Yeah, weird wording. It's been sitting there a while, so I'm not as sure anymore, but: when you have a program expressed as nicely as in Sawzall, how, in general, do you accumulate the responses to an earlier node for passing to a later one, without problems? This is certainly a matter of inserting another node, I suppose...

Which seems equivalent to the problem of maintaining state as well as the recursion question (which I already wrote some on). I currently am of the belief that a node must be let free to only output on some of its channels. It cannot output on any channel not mentioned in the chart, but is free to output on any of its described channels. This comes one step closer to multiple 'emit' calls compared to a single return but this does seem to solve the state/recursion problem.

As per your specific question of an accumulator node:

(goose, accum : accum, geese) accumulator

Where accumulator takes in a 'goose' and an accumulated pile of geese and can output a set of 'geese' or feedback into itself with the 'accum' channel. The problem here is initializing the 'accum' channel which cannot be done without some other node intervening. The data node could pass along an initializing state, but without it having some method to accumulate state it would always send an initializing state with its data. This is wrong.

This problem could be stated such as needing the ability to accumulate state to be able to accumulate data. How do we accumulate state? Clearly not in the same way that we accumulate data as we have not solved that problem yet. Either some node must initialize all states at the start of the chart, each node must specify some default initial input, or a way must be specified for nodes to run with partial inputs. The third feels most powerful and dangerous given that our current setup allows for nodes inputs to be filled from multiple nodes.

...

Five points; point 5 is the truly important one.

1) In general complicated problems will need either state or code generation. Statefulness is the Turing approach; code generation is the Church approach. Your summary is apt.

The catch is that we want a solution that gives us a solution for the halting problem. The solution doesn't have to be very nice, but it should have this property: if any component is hard to test for halting, it should be as shallow in the structure as possible. We want loops and recursion and code generation to exist above the level of the thing looping, recursing, or generating.

If we know a module will halt, and it's in a structure that will halt, then the whole thing will halt. It's an easy proof and the only one we need.

2) Partial in/out. If there is demand only for a subset of a chart's output the chart might run with a fraction of its input. I think that this requires that the branches ultimately be parallel, as in:

(i1, i2 : o1, o2) [ (i1:o1) a; (i2:o2) b ]

In general, a node needs all of its interfaces fulfilled unless the node can be expanded as a chart and proved to have parallel branches. Whether having an interface fulfilled means that data is available on the interface is questionable.

Take the example of a merge node, designed to give as output any item on any of its input channels. It evidently does not need every input at once. Then again, merge might be an exception.

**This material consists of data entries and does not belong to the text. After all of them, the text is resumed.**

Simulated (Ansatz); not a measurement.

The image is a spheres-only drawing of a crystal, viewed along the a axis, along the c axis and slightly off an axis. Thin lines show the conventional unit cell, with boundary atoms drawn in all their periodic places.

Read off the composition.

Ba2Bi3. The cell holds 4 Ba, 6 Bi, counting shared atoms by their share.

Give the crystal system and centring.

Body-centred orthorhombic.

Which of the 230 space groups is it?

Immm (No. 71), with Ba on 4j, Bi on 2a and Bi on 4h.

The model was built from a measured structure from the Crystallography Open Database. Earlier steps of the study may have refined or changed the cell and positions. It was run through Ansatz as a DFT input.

Take the further example of user input to a game, where processing in the game doesn't pause because no input is available -- but the fact that there is no key pressed is, itself, input. Is it best to represent that as a "no input" signal, or as an unfulfilled interface?

3) State should be admitted to. The need for state should percolate up a structure. One way or another a node should admit that it will be stateful (and on what scale will it be?).

4) We can do control flow charts and dataflow charts, but what about memory charts? What about 'resource' charts in general -- where the actual 'execution' is the making available of a resource to a program (and the various inverse executions are analyses, as always)? So I can dump 512 MB into the top of the chart, with 0 MB coming out the bottom, and let it assign the resource as it goes.

Mind that I'm not proposing this as a general extension to our current chart theory, just as another possibility to think about. But if we can find a way to tie it all together...

5) State and code generation can do each others' jobs (code generation being a sort of state). We already have a gode generation mechanism: the chartrunner.

Remember, from the perspective of the system as a whole, the chartrunner makes the charts and then executes them; even if it runs code to load a chart from disk, that code, from the system's perspective, has created the chart.

It seems like we can implement state and code generation on the chartrunner scale, then. Remember that all input to a program is first available to the chartrunner, after all.

We have something like:

(i, programname:o) chartrunner=[(programname:programcode) database; (i,programcode:o) interpreter]

Where programname is the name of the program, or whatever it is that the chartrunner needs to find the interpreter and run the program. After all, the chartrunner is itself an interpreter, and its programs (which are charts) are themselves loaded the same way that programs are loaded for other interpreters.

So what, then, if we indicate on the level of the chartrunner code the fact that we're looping? What if we syphon off one of the inputs to the program and use it to decide, before the program is ever run, how many times we'll run it?

I think if we explore this type of metaprogramming the notation will get messy for a while and then clean itself up as we understand better what we're doing. And I think this kind of metaprogramming will answer our questions and offer the type of expressive power I've been looking for.